LeBron James has made it clear that he has no concern for the slights and jabs from Donald Trump, preferring to turn public interest in their non-feud into focus on his community activism work instead.
In a new interview with The New York Times, James was asked about his efforts to get out the vote and whether he viewed success as the removal of President Trump, whom he’s “had some back-and-forth with.”
“I define success by our people going out and voting. … I don’t go back and forth with anybody,” he said in the Oct. 21 article. “And I damn sure won’t go back and forth with that guy. But we want better, we want change in our community. We always talk about ‘We want change,’ and now we have the opportunity to do that. “
James, who just won his fourth NBA championship, has been a focus of Trump, the Los Angeles County sheriff, and other right-leaning commentators due to his dedication to and endorsement of Black Lives Matter and his vocal criticisms of the various police shootings of unarmed Black people.
Trump slammed James this month for his outspokenness and activism, saying, “He’s a great basketball player, but people don’t want to see a guy that’s that way. They don’t want to see that. … He’s a hater,” Trump said. “You don’t want to sit down, watch a basketball game, and then watch somebody that hates your guts, OK,” he continued.
Los Angeles County Sheriff Alex Villanueva challenged James to double a reward being offered for information leading to the arrest of the man who shot two police officers who were sitting in their patrol car.

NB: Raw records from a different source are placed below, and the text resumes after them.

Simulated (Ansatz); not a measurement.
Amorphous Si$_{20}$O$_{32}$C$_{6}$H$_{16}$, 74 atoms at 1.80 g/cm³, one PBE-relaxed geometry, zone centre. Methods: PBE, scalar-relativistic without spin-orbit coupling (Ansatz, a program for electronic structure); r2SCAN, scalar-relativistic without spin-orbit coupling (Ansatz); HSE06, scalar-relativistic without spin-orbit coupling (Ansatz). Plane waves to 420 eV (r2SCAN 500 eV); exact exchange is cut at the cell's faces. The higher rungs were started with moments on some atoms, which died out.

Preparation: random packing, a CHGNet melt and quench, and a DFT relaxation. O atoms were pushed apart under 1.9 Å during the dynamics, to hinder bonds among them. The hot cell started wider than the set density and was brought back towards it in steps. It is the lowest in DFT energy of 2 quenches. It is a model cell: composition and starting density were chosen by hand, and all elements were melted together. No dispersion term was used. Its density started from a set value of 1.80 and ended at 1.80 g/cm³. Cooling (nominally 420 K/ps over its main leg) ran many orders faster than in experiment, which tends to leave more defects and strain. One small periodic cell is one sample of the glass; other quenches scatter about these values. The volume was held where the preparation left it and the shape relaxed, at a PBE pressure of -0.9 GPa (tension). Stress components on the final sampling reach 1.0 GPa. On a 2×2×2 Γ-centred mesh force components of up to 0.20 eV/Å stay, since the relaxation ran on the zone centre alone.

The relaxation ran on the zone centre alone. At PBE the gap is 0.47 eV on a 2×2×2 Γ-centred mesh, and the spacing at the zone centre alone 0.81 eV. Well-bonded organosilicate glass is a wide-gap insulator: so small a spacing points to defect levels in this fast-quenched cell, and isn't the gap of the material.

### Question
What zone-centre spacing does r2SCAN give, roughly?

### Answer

He said, “We need to appreciate that respect for life across professions, across races, creeds, and I’d like to see LeBron James step up to the plate and double that.”
Upon the shooting of the deputies, far-right critics like Candace Owens blamed the attack on Black Lives Matter, celebrities and athletes. James was targeted as the main culprit, despite the fact that no suspect had been identified and there was no known motive for the incident.
James had “zero comment” about the sheriff’s remarks before later expounding on ESPN, “But not one time have I ever said, ‘Let’s act violent toward cops.’ I just said that what’s going on in our community is not OK, and we fear for that, and we fear for our lives. It’s something that we go on every single day as a Black man and a Black woman and a Black kid, a Black girl. We fear. We fear that moment when we’re pulled over.”
In light of refusing to answer his opposition, the Los Angeles Lakers superstar has turned his energies to the 2020 election, and his organization More Than a Vote, whose mission is to exhort potential Black voters to cast their ballots.
“It’s simple. We believe that Black people, our community, we’ve been pushed away from our civic duty,” James said to The New York Times. “We’ve been fed misinformation for many years. And I’m in a position where I can educate people and, through More Than a Vote, educate people on how important this movement is, and how important their civic duty is. Not only to empower themselves, but to give back to their community as well.”
He added, “It’s something that we’re very passionate about — that I’m very passionate about. I’m happy and honored that I can have these athletes and these influencers and the people that want to be engaged with me as well.”